Zilch by Nancy Lublin

Zilch by Nancy Lublin

Author:Nancy Lublin
Language: eng
Format: epub
Publisher: Bloomsbury Publishing
Published: 2011-04-12T04:00:00+00:00


ADJUST YOUR SELECTION CRITERIA.

The problems start when you’re looking for board members. At worst, corporations seek board members with the biggest names, the people who will impress shareholders, or the CEO’s golf buddies. The fancy firm you’ve hired to find good candidates wants to impress you with the stature of their list. The pool of candidates is often ridiculously, incestuously small. Take a quick flip through a pile of Fortune 500 annual reports. You’ll see a lot of retirees—former this and ex that. This is the corporate board as career pasture. CEOs tout their board members’ vast past experience, but how about current network? Are they connected to the latest trends in technology—or do they still refer to the Internet as the World Wide Web? Why do so few boards in the for-profit world have what many not-for-profits seek—people who are younger, more innovative, more primed for networking, hungrier?

As you peruse the group photos of corporate boards, you’ll also notice the tokenism and how the same faces repeatedly crop up to fill the de rigueur woman and minority slots. At a conference two years ago I heard Laura d’Andrea Tyson, the Clinton administration official who now teaches at UC–Berkeley’s Haas School of Business, speak about the “male and pale” syndrome that afflicts corporate boards. Tyson, who sits on the boards of Morgan Stanley, AT&T, and Eastman Kodak, is right. According to an article in Fortune, women occupy only one out of every six company directorships. Being that women make up half the population, that seems a bit disproportionate, no? Even companies that talk about diversity as a priority don’t apply that principle to their corporate board membership. Chrysler has an explicit corporate diversity policy, but its board is lagging. Some industry observers have described its board as “a male frat party at the Vatican” and “a white polar bear in an igloo.” To Tyson’s denotation of male and pale, I’d also add stale. Most of these board members are old!
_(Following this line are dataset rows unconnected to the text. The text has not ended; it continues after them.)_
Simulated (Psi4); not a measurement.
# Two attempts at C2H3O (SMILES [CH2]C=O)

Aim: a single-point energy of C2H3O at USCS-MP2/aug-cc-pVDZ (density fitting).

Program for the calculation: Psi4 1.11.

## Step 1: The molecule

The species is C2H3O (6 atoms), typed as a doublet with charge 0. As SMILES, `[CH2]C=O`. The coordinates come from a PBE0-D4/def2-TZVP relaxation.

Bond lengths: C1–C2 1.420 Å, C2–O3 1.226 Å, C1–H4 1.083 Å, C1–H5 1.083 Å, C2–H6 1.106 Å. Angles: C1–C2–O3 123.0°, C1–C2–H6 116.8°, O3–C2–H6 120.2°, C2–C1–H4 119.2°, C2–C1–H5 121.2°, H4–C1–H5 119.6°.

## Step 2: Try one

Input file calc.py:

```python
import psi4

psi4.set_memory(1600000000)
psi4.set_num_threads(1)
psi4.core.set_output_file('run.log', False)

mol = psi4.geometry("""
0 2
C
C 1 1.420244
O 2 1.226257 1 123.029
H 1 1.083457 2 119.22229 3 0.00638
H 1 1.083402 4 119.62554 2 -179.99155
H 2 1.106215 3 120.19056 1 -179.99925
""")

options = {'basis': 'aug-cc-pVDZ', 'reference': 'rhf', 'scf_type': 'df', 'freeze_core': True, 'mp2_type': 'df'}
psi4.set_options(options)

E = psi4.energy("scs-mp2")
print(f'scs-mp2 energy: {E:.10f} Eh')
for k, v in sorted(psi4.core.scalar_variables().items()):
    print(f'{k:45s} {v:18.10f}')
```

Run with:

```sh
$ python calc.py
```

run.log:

The question is, how does this happen? One reason is basic human nature. We tend to gravitate to people who are like us, not just in race and age but in so many other ways, from schooling to career to club affiliations. Another reason is the homogeneity of the upper echelons of the corporate world—big companies want board members with extensive big-company experience and accomplishment, and these people tend to be older white males. To their credit, some companies are making a more active effort to select more diverse boards, just as corporate America is striving for more diverse management, but the progress is slow, as some still need to be convinced that it’s a valuable priority.

It’s not that I don’t like old white guys; it’s that I don’t think any kind of homogeneity is helpful. If the board is entirely young black women or middle-aged Greenwich Connecticuters or any other like-minded group, then the board will be limited in its ability to help the organization question, stretch, learn, grow, and succeed.